Imagine if in her Tuesday budget federal Finance Minister Chrystia Freeland announced higher taxes on capital gains — except for women, visible minorities and Black, LGBTQ+ and Indigenous Canadians. Most people would be appalled.
But woking up the tax system has many adherents. Just last week, I received emails from editors of two distinguished tax journals — Tax Notes, a leading U.S. publication, and the Canadian Tax Journal, seeking papers on “critical tax theory.”Are ethnically-specific taxes really something we should be considering?

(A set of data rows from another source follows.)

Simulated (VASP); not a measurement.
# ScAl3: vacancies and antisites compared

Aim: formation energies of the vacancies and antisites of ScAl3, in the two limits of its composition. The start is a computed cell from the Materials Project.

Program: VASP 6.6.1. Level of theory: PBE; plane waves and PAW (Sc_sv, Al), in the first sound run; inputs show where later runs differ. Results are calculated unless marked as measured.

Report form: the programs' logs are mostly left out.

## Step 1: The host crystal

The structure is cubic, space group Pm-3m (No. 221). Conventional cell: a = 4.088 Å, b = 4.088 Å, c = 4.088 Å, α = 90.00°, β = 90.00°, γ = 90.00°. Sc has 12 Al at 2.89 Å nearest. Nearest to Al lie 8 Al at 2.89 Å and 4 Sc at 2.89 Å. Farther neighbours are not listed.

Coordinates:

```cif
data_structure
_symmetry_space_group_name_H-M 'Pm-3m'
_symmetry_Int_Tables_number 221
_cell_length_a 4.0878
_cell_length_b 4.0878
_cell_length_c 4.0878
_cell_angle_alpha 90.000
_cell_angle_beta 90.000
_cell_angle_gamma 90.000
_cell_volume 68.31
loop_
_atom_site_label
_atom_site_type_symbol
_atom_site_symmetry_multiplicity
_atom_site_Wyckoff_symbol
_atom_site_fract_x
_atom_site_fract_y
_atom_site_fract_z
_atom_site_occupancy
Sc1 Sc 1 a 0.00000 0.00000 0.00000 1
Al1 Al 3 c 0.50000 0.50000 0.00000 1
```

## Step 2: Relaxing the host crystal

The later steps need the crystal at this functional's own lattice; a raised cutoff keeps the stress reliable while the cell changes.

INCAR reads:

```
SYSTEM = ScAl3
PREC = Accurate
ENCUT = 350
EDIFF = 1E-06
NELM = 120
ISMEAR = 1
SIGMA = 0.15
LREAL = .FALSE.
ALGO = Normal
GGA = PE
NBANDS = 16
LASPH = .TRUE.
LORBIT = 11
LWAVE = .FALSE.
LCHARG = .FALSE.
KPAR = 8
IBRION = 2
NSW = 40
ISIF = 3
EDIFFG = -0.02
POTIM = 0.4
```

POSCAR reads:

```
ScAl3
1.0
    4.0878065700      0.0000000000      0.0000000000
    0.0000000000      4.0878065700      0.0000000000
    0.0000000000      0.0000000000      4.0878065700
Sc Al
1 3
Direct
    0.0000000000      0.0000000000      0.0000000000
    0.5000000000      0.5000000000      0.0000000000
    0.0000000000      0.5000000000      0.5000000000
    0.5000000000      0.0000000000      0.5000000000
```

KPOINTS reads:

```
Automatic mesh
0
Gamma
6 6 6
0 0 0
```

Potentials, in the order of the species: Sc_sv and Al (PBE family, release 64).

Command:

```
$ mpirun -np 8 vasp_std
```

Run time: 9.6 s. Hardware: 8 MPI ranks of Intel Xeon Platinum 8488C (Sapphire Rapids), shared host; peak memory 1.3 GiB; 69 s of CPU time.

Mainstream tax theory argues the overriding objective of taxation is to raise revenue to cover the cost of public services. There are three main criteria for a “good” tax structure: efficiency, simplicity and equity.
Efficiency means taxes involve minimal distortion of economic activity: they raise revenue without inducing people to change their economic choices for tax reasons.
Tax equity has long been based on the twin notions of “horizontal equity” — people with the same incomes, consumption or wealth should pay the same taxes — and “vertical equity”: those with greater ability to pay should pay more.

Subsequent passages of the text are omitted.